Hey @benjaminsuch , interesting musings on HBAO. I know the base theory behind HBAO, and read in the references leading up to GTAO that it’s the same basic Horizon-based idea.
Never actually read the source or saw any design diagrams as HBAO was under NDA and closed source.
As for the questions
To me it’s 100% worth it, because without it you can’t build a GPU-driven drawer as easily. It makes culling performance much more predictable as well, because meshlets have excellent spatial distribution.
Consider a large terrain for example, with nothing else but just meshlet shading and occlusion culling - you’re going to be submitting a tiny fraction of the overall geometry to the GPU, instead of the entire mesh.
I actually tried without and without meshlets, with meshlets it was a lot harder initially. But as long as you’re comfortable writing sorting compute shaders - you can generally overcome that. Or if doing CPU-driven draw is fine for you - you don’t even have an issue in the first place.
Right now I don’t do LoDs explicitly. Users are free to swap geometries on the fly, from the CPU-side though, so anything that exists in Unity or here in thee.js is double and is arguably easier because Shade has full set of dynamic spatial acceleration structures, so you can quickly figure out what’s visible and how far away from the camera. I plan to build virtual geometry tech in the future. I have experience with it already, and the processing code, which is the hardest part - already exists.
Yes, it’s a fully streaming engine.
DDGI is actually built into the engine. It’s just off by default because RTX load is quite significant, especially on the lower-end devices. Oh yeah, Shade has a full software (compute sahders) ray-tracer implementation.
Both yes and no. The engine is almost entirely GPU-driven, so any expensive work happens on the GPU. The draw is issued by the GPU, culling is done by the GPU, sorting is done on the GPU etc. For complex scenes with a lot of materials Shade might have about ~4ms overhead on the CPU. For typical scenes it’s closer to 1ms, doesn’t matter if you have 1 mesh or 1,000,000 meshes.

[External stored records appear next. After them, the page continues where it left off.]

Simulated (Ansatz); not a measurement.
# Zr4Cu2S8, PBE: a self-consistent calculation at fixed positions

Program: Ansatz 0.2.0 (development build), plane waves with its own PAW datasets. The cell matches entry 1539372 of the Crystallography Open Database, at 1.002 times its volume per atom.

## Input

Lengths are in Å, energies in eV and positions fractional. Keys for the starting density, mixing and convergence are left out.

JavaScript is an explicitly single-threaded language, and I wanted the engine to be as close to being a pure javascript library as possible, so I write code to either be so fast on the CPU that it’s not an issue, or I move it to the GPU so that the user has the main thread almost entirely to themselves to do other work on, such as programming gameplay
Worth qualifying perhaps, I write performance-critical code in C-style, which makes it about 2-4 times slower than C on average, but put it differently - it’s a couple of orders of magnitude faster than idiomatic (how you would normally write it) JavaScript.